In ChenyueLiu/ivqr: Perform inverse quantile regression by solving mixed integer linear programming
knitr::opts_chunk$set(
collapse = TRUE,
comment = "#>",
fig.width=9,
fig.height=3.6
)
require(ivqr)
Usage Demonstration
Data and Background
We will use a subsample of r nrow(angrist1993) observations from the data used in Angrist(1993). The original data soviii_ang93b.tab can be found here. We adopt the same treatment as did Angrist1993_Table2.do, which can be found here. And we further drop the observations containing na.

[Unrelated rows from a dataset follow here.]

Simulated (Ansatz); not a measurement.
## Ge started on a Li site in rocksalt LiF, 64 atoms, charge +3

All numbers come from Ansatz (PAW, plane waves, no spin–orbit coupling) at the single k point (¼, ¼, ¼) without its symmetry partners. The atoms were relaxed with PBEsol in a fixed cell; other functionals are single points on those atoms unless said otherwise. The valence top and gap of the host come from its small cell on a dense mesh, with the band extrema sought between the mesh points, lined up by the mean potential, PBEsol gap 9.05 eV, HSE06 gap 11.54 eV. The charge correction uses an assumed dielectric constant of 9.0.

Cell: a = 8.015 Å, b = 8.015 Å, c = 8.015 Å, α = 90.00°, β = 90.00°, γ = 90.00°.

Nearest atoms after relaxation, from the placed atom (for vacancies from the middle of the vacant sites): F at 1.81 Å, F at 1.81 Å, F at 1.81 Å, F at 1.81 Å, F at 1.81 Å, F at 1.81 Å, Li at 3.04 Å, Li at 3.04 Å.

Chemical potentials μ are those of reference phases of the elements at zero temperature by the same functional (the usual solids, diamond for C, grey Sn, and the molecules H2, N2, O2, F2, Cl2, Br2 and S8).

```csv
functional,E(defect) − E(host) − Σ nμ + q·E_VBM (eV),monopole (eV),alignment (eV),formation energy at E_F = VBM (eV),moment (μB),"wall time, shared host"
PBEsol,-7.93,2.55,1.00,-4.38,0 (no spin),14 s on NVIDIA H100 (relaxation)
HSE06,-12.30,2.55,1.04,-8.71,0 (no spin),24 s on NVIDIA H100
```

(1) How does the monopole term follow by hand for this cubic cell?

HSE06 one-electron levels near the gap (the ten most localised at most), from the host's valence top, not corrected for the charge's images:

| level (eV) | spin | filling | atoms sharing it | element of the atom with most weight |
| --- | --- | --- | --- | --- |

The data is included with ivqr and has the following structure, lnearn is the logarithm of the respondent's earning in 1986, vietnam, age, yrsrv, drafted, officer, curmar, nonwhite are control variables capturing the personal characteristics of the veteran; eddif is the grade increment since entering the military; anyva stands for whether VA education benefits were used by the respondent, which serves as an instrument for grade increment in Angrist(1993)
library(ivqr)
knitr::kable(head(angrist1993, n = 10))
We generate the subsample using the command angrist by interacting the instrument variable anyva, and endogenous variable eddif with control variables.
n=100
pD=3
angrist_data=angrist(n,pD)
sim_data<-data.frame(angrist_data$Y,angrist_data$D,angrist_data$Z)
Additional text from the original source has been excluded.